Still, noted Weisberg, there are standards: “Every episode is submitted to the people at the network who tell us what we can do. You literally can say shit but not f---.”

Cherry quickly drew a laugh when he injected: “You can’t say 'f---' here, too.”

Johnson said while there are different standards, you learn the rules and learn to live with them. “The rules are a little bit more lax,” said Johnson, “but there are certain things we still can’t do. There are different versions of each episode that may be better than what we can air.”

Cherry said he has not been given a “correction” yet because he is “pretty aware of what I can do.”
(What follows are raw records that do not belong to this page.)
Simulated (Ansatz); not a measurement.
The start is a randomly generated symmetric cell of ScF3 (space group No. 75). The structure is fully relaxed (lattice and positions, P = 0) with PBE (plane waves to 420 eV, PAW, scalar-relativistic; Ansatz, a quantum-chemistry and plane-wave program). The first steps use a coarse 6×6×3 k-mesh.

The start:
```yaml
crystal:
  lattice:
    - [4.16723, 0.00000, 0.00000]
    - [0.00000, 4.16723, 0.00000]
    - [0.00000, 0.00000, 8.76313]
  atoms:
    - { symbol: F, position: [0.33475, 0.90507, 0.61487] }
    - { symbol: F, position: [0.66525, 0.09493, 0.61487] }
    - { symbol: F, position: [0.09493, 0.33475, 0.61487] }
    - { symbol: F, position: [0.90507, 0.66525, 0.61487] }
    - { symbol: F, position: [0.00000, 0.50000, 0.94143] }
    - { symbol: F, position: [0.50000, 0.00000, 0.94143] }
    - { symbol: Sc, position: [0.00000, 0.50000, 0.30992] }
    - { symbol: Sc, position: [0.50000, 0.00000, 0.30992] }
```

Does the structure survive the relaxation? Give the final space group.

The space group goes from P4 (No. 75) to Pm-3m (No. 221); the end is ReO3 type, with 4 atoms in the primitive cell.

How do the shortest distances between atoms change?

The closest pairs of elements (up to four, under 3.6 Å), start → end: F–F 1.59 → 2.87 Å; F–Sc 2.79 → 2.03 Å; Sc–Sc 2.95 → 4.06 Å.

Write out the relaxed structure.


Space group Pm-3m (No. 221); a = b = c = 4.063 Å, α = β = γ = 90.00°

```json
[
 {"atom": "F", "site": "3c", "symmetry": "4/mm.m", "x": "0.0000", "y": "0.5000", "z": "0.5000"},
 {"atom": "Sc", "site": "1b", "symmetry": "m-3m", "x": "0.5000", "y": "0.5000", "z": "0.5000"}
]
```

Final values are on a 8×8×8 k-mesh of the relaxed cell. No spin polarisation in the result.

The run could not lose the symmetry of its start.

“You can show touch more cleavage than you might on a (broadcast) network,” said Cherry, “but (there are still limits to what is) acceptable for cable.”

“Thematically, we’ve been given total liberty,” said Johnson. “It really comes down to language, nudity and, to some extent, violence.”

Cherry, who famously was alleged to have hit actress Nicollette Sheridan the set of Desperate Housewives, drew a big laugh when he added: “The only violence on Desperate Housewives was really behind the scenes.”

While standards might be looser for their shows, the showrunners agreed that applies to all of the growing list of original programs on cable TV, so that isn’t enough any more.

“The truth is there will always be shows that maybe try to spice it up with language, violence and nudity,” said Cherry. “At the end of the day it is what the writers have to say that matters.”

“Nudity and swearing and violence are great,” added Cherry, “but now they are so ubiquitous. I think ideas are king.”